Keeping device UI and collateral in sync for a global hardware brand (anonymised)

Keeping device UI and collateral in sync for a global hardware brand (anonymised)

Background

A global enterprise hardware manufacturer needed its device UI, drivers, and customer-facing collateral to move together in several languages without the last‑minute rebuilds that had become routine. The content spanned embedded UI strings, XML/DITA‑style docs, and InDesign marketing assets. Cadence was monthly with hotfixes.

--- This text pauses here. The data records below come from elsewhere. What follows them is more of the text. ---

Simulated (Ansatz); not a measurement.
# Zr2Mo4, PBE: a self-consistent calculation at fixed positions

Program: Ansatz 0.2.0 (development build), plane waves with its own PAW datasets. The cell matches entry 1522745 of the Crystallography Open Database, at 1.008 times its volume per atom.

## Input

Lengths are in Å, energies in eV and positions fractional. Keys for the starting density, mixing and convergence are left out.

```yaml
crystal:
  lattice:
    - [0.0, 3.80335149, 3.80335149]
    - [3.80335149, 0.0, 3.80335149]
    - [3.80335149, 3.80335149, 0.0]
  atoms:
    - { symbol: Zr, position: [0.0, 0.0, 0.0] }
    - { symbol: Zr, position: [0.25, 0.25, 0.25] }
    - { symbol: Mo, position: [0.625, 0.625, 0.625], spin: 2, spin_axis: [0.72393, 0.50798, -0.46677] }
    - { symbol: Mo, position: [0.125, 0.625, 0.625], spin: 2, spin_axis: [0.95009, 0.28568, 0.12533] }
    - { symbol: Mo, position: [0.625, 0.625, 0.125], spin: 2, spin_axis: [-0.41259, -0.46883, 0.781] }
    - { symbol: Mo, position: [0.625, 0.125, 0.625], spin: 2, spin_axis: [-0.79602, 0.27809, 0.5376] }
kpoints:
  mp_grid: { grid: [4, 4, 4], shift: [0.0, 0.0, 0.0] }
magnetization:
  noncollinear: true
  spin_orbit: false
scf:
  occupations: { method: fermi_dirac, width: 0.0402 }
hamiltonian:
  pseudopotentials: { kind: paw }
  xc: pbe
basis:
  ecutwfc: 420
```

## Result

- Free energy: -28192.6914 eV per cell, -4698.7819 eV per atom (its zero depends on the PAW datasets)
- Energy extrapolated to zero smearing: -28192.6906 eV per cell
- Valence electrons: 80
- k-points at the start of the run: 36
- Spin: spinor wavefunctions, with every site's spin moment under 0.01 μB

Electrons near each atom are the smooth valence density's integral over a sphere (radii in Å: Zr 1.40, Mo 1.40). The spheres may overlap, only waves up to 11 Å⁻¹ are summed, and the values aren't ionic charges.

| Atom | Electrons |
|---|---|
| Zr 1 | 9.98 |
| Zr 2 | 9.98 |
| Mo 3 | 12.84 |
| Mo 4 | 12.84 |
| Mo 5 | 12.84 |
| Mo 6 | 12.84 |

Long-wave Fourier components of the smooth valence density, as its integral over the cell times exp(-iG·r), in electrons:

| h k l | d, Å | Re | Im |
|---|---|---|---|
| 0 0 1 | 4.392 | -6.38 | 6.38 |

Stakeholders included device firmware engineers and build/release, a localisation PM, vendor PMs, DTP specialists, and translators/reviewers for fr‑FR, de‑DE, it‑IT, es‑ES, nl‑NL, sv‑SE, pl‑PL, pt‑BR, zh‑CN, zh‑TW, ja‑JP and ko‑KR.

What I built

A split pipeline: (1) device/UI strings travelled as safe XLIFF with explicit placeholders and reversible mapping; (2) technical docs validated against XML rules (XSD + Schematron) before packaging; (3) InDesign jobs exported clean IDML with a manifest so assets round‑tripped intact.

Small helpers normalised language codes and filenames across teams; QA checks caught mismatched tags, placeholder drift and overset text before sign‑off.

How we ran it together

Engineering supplied labeled drops; PMs launched translation from templates; translators worked in CAT‑friendly packages; DTP rebuilt with the manifest; firmware and docs returned on predictable schedules. A tiny pilot round‑trip ran each cycle to catch regressions.

Outcome

Build failures tied to localisation disappeared, DTP cycles shortened, and adding a new locale became a repeatable step rather than a mini‑project. People focused on content and design instead of repairing structure.

What I’d keep today

The reversible mapping for UI strings, XML gates that speak the domain’s rules, and the manifest for IDML. They remove most of the avoidable friction in mixed hardware+docs environments.